The polymath spirit of American countercultural hero Harry Smith – filmmaker, artist, folk-song collector, psychonaut and magician – is hard to pin down, let alone summon in the sedate surroundings of the Barbican’s cinema. Yet writer Alan Moore and artist, critic and musician Edwin Pouncey pay their respects admirably tonight, in an event programmed as part of the Barbican’s Watch Me Move: The Animation Show exhibition, conjuring up a soundtrack of poetic biography and collaged noise to a screening of Smith’s No. 12: Heaven and Earth Magic (1957).

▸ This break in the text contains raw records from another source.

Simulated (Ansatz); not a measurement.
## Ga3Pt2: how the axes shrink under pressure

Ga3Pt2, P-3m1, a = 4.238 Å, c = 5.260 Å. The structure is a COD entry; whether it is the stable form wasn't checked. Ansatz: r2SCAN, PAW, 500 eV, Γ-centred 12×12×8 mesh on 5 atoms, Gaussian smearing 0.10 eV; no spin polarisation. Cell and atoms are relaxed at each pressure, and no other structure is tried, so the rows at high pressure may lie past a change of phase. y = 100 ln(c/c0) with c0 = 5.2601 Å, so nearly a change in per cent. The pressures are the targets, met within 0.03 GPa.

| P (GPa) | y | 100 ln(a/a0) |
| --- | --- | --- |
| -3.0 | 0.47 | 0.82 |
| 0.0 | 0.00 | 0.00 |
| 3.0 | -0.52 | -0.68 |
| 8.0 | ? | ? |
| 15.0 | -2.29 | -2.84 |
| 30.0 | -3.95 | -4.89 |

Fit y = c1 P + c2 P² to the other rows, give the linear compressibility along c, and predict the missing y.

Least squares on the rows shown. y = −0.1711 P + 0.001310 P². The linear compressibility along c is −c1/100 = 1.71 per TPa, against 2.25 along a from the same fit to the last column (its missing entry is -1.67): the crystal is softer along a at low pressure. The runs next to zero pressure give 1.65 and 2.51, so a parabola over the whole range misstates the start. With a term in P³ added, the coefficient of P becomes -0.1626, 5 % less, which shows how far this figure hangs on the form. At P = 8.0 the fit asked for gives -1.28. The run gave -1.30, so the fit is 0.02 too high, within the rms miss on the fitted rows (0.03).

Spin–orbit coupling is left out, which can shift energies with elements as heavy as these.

Smith’s animated film is enchanting, funny and gnomic: a kinetic jumble of alchemical processes as imagined by a vaudeville showman, in which cats, cows, clocks, hammers, sarcophagi and watermelons tumble through Heath Robinson-esque machinery that you assume is located somewhere in the mind. At one point Moore perceptively describes Smith as ‘steampunk’, which describes perfectly the film’s junk-shop magic, although the term wasn’t coined until a few generations later. Smith’s was also an aesthetic that, in the 1960s, seemed to travel particularly well to Britain, with The Beatles and Monty Python’s Flying Circus employing a similar Victoriana-inspired psychedelia; I would hazard a guess that the younger Alan Moore encountered it first in this form.

Moore’s skill as a comics writer fits him well for narrating the moving image. Seated in a conspicuously cosy leather chair (which throws a distracting shadow across the screen), he recounts a subjective version of Smith’s life story, from Portland, Oregon childhood to death at the Chelsea Hotel, in a rhythmic present-tense style. Moore’s eye for everyday, even trashy magic is keen and wry, evoking the occult power of New York City’s streets and peep shows, and journeying with abandon into Smith’s psychic and physical desires.

Edwin Pouncey

Edwin Pouncey

At first, his sonorous Northamptonshire tones, too heavily amplified for the small cinema, threaten to drown out Edwin Pouncey’s more subtle soundtrack, but this seems to resolve over the course of the film. Pouncey, otherwise known as comics artist and illustrator Savage Pencil, echoes Smith’s collaged visuals with field recordings and radio interference, processing parts of the film’s original soundtrack which consists mostly of sound effects and is somewhat reminiscent of Walter Ruttmann’s 1930 ‘blind cinema’ piece, Weekend.

As the film progresses, the ghost-in-the-machine clutter can be heard in more detail: what sounds like circuit-bent toy instruments spit out fragments of melody, and some harsh, high-end electronic tones are tweaked and filtered as, on the screen, skeletons operate one of Smith’s mysterious devices. In fact, the sound as a whole has an internal, bony quality, with squeaks and squelches that sound as bodily as they do industrial, making for a trip into this mercurial artist’s complex interior world – an “inner-space race”, as Moore puts it – that’s both disturbing and affectionate, with a dark, anarchic humour that you imagine Harry Smith himself would have appreciated.